The state wants a judge to decide whether the East Peoria group is a charity. Matt Hale, the group's 27-year-old leader, also is named in the lawsuit.
Ryan says at this point, there's no evidence of any criminal activity or financial irregularities by the church, but neither is there any public accounting of how the hate group receives or spends its money.
Charities must register with the attorney general's office under Illinois law. If the group is declared a charity, Ryan wants it to stop all activities until it accounts for its funding, and provides annual updates.
"No organization has the right to exploit the protections and benefits the law affords charities," Ryan said.
As to whether the attorney general is also investigating any possible criminal aspects of the church, Schlesinger reports Ryan says only that his special prosecutions unit is working on the case but he refuses to offer any specifics. The Justice Department is also currently considering whether there are sufficient grounds for a federal investigation of Hale's organization.
Ryan's Charitable Trusts Bureau launched an investigation of the World Church of the Creator after Smith's two-state shooting spree over the Fourth of July weekend left two dead and nine others injured. All the victims were black, Jewish or Asian.
Investigators quickly linked Smith, who killed himself at the end of the rampage, to Hale's group. Smith earlier had run-ins with authorities in Illinois and Indiana when he blanketed communities with the group's hate literature.

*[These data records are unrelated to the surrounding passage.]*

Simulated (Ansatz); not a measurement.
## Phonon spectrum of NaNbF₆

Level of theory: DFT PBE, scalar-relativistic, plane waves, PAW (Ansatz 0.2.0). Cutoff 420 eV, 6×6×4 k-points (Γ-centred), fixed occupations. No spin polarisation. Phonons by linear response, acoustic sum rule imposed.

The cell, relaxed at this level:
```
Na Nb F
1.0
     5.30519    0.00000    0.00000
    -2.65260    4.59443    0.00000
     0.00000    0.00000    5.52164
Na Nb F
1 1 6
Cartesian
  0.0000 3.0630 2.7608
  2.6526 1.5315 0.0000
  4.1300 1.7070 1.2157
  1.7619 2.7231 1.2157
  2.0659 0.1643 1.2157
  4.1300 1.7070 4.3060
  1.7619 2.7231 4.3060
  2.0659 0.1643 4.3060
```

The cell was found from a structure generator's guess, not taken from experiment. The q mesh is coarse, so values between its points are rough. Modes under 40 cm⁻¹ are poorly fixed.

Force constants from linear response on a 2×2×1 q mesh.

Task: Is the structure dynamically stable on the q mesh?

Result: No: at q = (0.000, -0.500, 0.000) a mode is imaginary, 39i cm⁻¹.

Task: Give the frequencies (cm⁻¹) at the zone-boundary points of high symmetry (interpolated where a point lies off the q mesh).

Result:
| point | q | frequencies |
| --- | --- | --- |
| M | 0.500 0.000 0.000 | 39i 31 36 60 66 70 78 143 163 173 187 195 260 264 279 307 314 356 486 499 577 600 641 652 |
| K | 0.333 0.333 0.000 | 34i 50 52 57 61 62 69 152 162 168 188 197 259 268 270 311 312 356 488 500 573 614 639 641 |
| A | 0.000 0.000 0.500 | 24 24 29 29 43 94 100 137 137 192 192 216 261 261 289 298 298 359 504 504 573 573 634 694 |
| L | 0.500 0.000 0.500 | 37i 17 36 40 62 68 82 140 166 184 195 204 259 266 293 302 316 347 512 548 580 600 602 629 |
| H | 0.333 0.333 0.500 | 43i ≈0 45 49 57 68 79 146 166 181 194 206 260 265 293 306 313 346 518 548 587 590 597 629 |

Hale said today he believes his organization followed the law. He said he chose not to register the World Church of the Creator with the state or pay any taxes based on informal talks he had with an attorney four years ago.
"It's my understanding from attorney consultation in the past that you don't have to file paperwork with the state. We're going to find that out very soon through the court system," Hale said.
Ryan said that by raising money to benefit a "religious, not-for-profit entity," the organization is leading the public to believe it is soliciting for charitable purposes. The lawsuit was filed in Cook County Circuit Court.